Modernizing my blog with Docker, Visual Studio Code and GitLab

2023-12-30

I’ve recently moved this blog from GitHub Pages to GitLab Pages. Honestly, it started to become a bit awkward to have it hosted on the biggest competitor’s platform, while working at GitLab for more than a year now. From now on, both the code and the content of this website will be available here.

During the migration, I’ve decided to also upgrade the Jekyll theme powering the website, minima. My main goal was to get its dark version, only available in 3.0 onwards. (The blog’s colors now follow the user’s operating system or browser settings.) To do the upgrade and test my changes, I first had to create a local development environment on my computer and install the right version of Ruby. At this point, I thought to myself:

I can do better.

As a consequence of that thought, this post chronicles my journey into the rabbit hole of Visual Studio Code Dev Containers. I’ll document how I’ve adopted it in this project, and I’ll describe my take on integrating it with a DevOps platform like GitLab.

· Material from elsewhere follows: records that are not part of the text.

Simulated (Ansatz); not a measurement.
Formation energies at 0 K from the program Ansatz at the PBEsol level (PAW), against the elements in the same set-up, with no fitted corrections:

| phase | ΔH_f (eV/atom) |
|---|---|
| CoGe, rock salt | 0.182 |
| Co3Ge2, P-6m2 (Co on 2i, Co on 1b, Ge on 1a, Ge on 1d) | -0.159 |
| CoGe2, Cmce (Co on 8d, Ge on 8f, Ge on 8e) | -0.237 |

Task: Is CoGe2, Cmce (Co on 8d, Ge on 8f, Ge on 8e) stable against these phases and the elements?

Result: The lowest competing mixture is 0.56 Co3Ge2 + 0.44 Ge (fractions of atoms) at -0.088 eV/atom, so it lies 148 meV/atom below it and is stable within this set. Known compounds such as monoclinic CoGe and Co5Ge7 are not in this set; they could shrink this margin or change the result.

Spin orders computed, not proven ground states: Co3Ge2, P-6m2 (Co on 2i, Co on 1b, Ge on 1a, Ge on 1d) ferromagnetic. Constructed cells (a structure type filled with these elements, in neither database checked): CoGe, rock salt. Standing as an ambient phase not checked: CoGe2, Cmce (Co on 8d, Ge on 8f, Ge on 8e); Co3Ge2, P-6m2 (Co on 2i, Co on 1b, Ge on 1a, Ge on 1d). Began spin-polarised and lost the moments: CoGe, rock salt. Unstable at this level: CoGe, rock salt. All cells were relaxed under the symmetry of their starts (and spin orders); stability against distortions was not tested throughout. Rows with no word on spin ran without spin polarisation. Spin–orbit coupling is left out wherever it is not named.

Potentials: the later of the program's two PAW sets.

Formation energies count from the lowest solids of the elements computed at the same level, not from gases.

Let me start by saying this: I think that Visual Studio Code Dev Containers is the single best thing that happened to developer productivity in the last couple of years. Why do I say that? Follow along, and I will show you how one can save a lot of time, effort, and headache in their own projects by adopting a similar setup with this technology at the core of it.

In the rest of this post, whenever I reference some code in the repository backing up this blog, I’ll use this revision. It’s the last commit on the main branch at the time of writing. Also, the links to GitLab’s documentation all reference version 16.7, because that was the version running on GitLab.com while I was setting these all up.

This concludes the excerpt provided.